It’s time for another fig roundup! Unfortunately it appears that our trees are done with figs for the season. The fruit flies have thoroughly infested them. Before the flies were everywhere we ate figs in a number of different ways.
One of the first ways we at them was broiled with goat cheese and a variety of different toppings. Crushed pistachios, honey, fig balsamic, prosciutto… it’s all good. Fresh figs are also tasty added to salad and eaten with a balsamic style dressing.
I also made fig compote, fig balsamic reduction, and fig infused vokda in addition to freezing a batch of figs. I haven’t used the frozen figs yet.
Figs make a great addition to baked goods.
To make the muffins, I started with a basic breakfast muffin recipe and changed it quite a bit.
- 2 cups whole wheat flour
- 2 teaspoons baking powder
- 1/2 teaspoon salt
- 1 teaspoon cinnamon
- 1/2 teaspoon ginger
- 1 teaspoon vanilla
- 1 egg
- 3/4 cup milk
- 1/4 cup vegetable or canola oil
- 1/4 cup honey
- 1/4 cup brown sugar
- 2 cups chopped figs
Combine dry ingredients in large mixing bowl. Mix in chopped figs. Combine egg, milk, oil, brown sugar and honey and beat well. Add to dry ingredients, mixing until just moistened. Spoon into greased muffin pan, filling 2/3 full. Bake at 400 degrees for 18-20 minutes.
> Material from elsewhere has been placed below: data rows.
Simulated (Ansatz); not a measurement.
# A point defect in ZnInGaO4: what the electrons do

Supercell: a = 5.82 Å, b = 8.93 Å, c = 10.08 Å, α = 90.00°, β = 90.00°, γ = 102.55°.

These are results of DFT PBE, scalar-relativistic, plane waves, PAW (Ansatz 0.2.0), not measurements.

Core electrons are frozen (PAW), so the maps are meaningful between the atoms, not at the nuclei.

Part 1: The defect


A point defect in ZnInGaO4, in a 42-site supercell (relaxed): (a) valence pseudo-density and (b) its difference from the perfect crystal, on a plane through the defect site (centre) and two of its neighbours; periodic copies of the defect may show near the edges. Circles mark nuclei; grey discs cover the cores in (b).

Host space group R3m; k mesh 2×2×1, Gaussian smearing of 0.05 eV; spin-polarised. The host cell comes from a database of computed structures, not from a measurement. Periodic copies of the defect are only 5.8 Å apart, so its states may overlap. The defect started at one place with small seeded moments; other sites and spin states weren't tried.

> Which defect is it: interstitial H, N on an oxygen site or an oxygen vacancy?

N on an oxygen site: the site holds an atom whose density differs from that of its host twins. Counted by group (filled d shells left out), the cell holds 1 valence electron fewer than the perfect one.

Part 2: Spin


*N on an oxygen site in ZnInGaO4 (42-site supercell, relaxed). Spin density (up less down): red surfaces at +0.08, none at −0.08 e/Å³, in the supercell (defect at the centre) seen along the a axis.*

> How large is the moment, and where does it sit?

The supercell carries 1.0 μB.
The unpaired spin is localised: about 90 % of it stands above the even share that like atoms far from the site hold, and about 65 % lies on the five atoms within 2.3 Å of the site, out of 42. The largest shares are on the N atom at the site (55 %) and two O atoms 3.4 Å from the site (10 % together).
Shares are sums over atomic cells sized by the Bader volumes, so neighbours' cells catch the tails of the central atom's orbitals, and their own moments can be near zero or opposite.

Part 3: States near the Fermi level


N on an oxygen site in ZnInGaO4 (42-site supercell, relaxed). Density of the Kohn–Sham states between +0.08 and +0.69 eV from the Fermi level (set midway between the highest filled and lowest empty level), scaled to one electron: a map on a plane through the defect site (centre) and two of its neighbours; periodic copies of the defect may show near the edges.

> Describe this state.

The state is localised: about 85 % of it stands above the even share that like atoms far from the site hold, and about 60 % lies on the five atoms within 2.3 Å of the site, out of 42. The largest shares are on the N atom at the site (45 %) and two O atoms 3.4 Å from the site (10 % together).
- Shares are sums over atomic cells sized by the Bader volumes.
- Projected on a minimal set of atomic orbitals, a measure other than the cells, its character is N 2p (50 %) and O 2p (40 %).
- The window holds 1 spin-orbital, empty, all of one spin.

Next time I might use more brown sugar or all brown sugar and no honey to make them just a tad bit sweeter. Regardless, the muffins were very good. Because we weren’t able to eat them all right away, I froze a few and have been eating them for breakfast on the weekends.
Never content to use a recipe just as it’s called for, I modified this fig cake recipe to my liking.
- 2 cups mashed figs
- 2 cups sugar
- 1/4 cup oil
- 1/2 cup applesauce
- 4 eggs
- 2 cups + 2 tablespoons flour
- 1 tsp cinnamon
- 1/2 tsp ginger
- 1 tsp baking soda
- Additional fig slices for topping
Mix together sugar and wet ingredients. Combine dry ingredients and add to wet ingredients, mixing well. Oil and flour a cake pan (I used two 9″ round pans). Bake in 350 degree oven for 45 minutes. With about 15 minutes left, remove cakes and add fig slices to top. The cake will be golden brown on the top when finished. Check with toothpicks to see if the center is finished.